Can Russia Change?

THE DISAPPOINTMENT OF THE PRESENT

There was celebration in the State Department when Boris Yeltsin won re-election last July, but polls show that in Moscow and other Russian cities and towns there was no joy, only relief, a sense of having dodged a return to the past and the Communist Party. Political celebration, after all, usually welcomes a beginning, and the Yeltsin regime, everyone understood, was no beginning at all. Yeltsin had accomplished a great deal both as an outsider and as a president, but now, in his senescence, he represented the exhaustion of promise.

To prevail, Yeltsin had been willing to do anything, countenance anything, promise anything. Without regard for his collapsed budget, he doled out subsidies and election-year favors worth billions of dollars; he gave power to men he did not trust, like the maverick general Aleksandr Lebed; he was willing to hide from, and lie to, the press in the last weeks of the campaign, the better to obscure his serious illness.

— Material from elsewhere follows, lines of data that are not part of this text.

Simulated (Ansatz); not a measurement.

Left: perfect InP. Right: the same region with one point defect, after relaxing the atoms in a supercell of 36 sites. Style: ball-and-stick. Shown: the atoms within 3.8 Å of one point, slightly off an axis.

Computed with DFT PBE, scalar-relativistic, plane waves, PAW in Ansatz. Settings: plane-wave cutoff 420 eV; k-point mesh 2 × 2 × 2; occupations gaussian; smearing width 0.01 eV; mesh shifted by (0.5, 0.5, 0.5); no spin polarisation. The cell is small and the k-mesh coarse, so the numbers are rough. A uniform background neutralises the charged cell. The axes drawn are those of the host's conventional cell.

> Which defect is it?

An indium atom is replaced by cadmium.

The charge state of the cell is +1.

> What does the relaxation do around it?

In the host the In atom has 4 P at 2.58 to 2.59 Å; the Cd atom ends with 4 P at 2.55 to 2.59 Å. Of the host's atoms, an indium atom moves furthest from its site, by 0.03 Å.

Power in Russia is now adrift, unpredictable, and corrupt. Just three months after appointing Lebed head of the security council, Yeltsin fired him for repeated insubordination, instantly securing the general's position as martyr, peacemaker, and pretender to the presidency. On the night of his dismissal, Lebed giddily traipsed off to see a production of Aleksei Tolstoy's Ivan the Terrible. "I want to learn how to rule," he said.